What happens after death is so unspeakably glorious that our imagination and our feelings do not suffice to form even an approximate conception of it. The dissolution of our time-bound form in eternity brings no loss of meaning. – Carl Jung
Death is not extinguishing the light; it is putting out the lamp because dawn has come. – Rabindranath Tagore
Die happily and look forward to taking up a new and better form. Like the sun, only when you set in the west can you rise in the east. – Rumi
Death is simply a shedding of the physical body like the butterfly shedding its cocoon. It is a transition to a higher state of consciousness where you continue to perceive, to understand, to laugh, and to be able to grow. – Elizabeth Kubler-Ross
I’m not afraid of death because I don’t believe in it. It’s just getting out of one car and into another. – John Lennon
Everything science has taught me – and continues to teach me – strengthens my belief in the continuity of our spiritual existence after death. Nothing disappears without a trace. – Wernher von Braun
The virtues we acquire, which develop slowly within us, are the invisible links that bind each one of our existences to the others – existences which the spirit alone remembers, for Matter has no memory for spiritual things. – Honore Balzac
After each sunset comes a sunrise. – Abdu’l-Baha
Every death is also a birth.
We spend nine months in our mother’s womb; and our birth into this world means we die to the womb-world. Then, if we’re lucky, we spend a century or so in this world. Inevitably, when we die to this material world we pass into the next existence, the world of the spirit.
That means we die twice—once, to the womb-world; and again, to this world. We leave each of those places behind and graduate into a fresh life. We’re born twice, too—our final birth transmits the human soul to a new plane of existence, to an afterlife, to a divine, spiritual world. For that second birth, the Baha’i teachings say, we need to develop the means that will allow us to have an everlasting life:
That divine world is manifestly a world of lights; therefore man has need of illumination here. That is a world of love; the love of God is essential. It is a world of perfections; virtues or perfections must be acquired. That world is vivified by the breaths of the Holy Spirit; in this world we must seek them. That is the Kingdom of life everlasting; it must be attained during this vanishing existence.

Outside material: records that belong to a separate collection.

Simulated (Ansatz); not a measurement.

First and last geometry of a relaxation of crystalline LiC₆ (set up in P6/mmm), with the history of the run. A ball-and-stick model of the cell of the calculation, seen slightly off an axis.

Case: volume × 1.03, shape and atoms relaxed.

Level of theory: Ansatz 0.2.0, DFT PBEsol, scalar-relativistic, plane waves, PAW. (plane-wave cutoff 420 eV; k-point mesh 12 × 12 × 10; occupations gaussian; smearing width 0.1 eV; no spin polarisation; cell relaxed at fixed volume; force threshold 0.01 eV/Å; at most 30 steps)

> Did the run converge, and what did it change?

By what means can man acquire these things? How shall he obtain these merciful gifts and powers? First, through the knowledge of God. Second, through the love of God. Third, through faith. Fourth, through philanthropic deeds. Fifth, through self-sacrifice. Sixth, through severance from this world. Seventh, through sanctity and holiness. Unless he acquires these forces and attains to these requirements he will surely be deprived of the life that is eternal. But if he possesses the knowledge of God, becomes ignited through the fire of the love of God, witnesses the great and mighty signs of the Kingdom, becomes the cause of love among mankind, and lives in the utmost state of sanctity and holiness, he shall surely attain to second birth, be baptized by the Holy Spirit and enjoy everlasting existence. – Abdu’l-Baha, Foundations of World Unity, pp. 63-64.
Here are Abdu’l-Baha’s beautiful, plainly-stated requirements in list form:
- The knowledge of God
- The love of God
- Philanthropic deeds
- Severance from this world
- Sanctity and holiness.
This unique list—a ladder to an everlasting existence—can help every human being attain heavenly grace.
In the Baha’i concept of the afterlife, the spiritual development we accomplish here readies and prepares us for what we’ll need there in the next stage of our existence. When Abdu’l-Baha says “Unless he acquires these forces and attains to these requirements he will surely be deprived of the life that is eternal,” he doesn’t mean that our “second birth” somehow won’t take place. Obviously, everyone goes through that experience of death and rebirth into the spiritual realm. But not everyone arrives there suitably equipped:
If he attains rebirth while in the world of nature, he will become informed of the divine world. He will observe that another and a higher world exists. Wonderful bounties descend; eternal life awaits; everlasting glory surrounds him. All the signs of reality and greatness are there. He will see the lights of God. All these experiences will be his when he is born out of the world of nature into the divine world. Therefore, for the perfect man there are two kinds of birth: the first, physical birth, is from the matrix of the mother; the second, or spiritual birth, is from the world of nature. In both he is without knowledge of the new world of existence he is entering. Therefore, rebirth means his release from the captivity of nature, freedom from attachment to this mortal and material life. – Abdu’l-Baha, The Promulgation of Universal Peace, pp. 304-305.
Release and freedom, the Baha’i teachings call this new stage of human existence. Those conditions require each of us to make a conscious decision in this life, which involves turning to God, doing good for others and detaching from the physical in favor of the spiritual realities of life.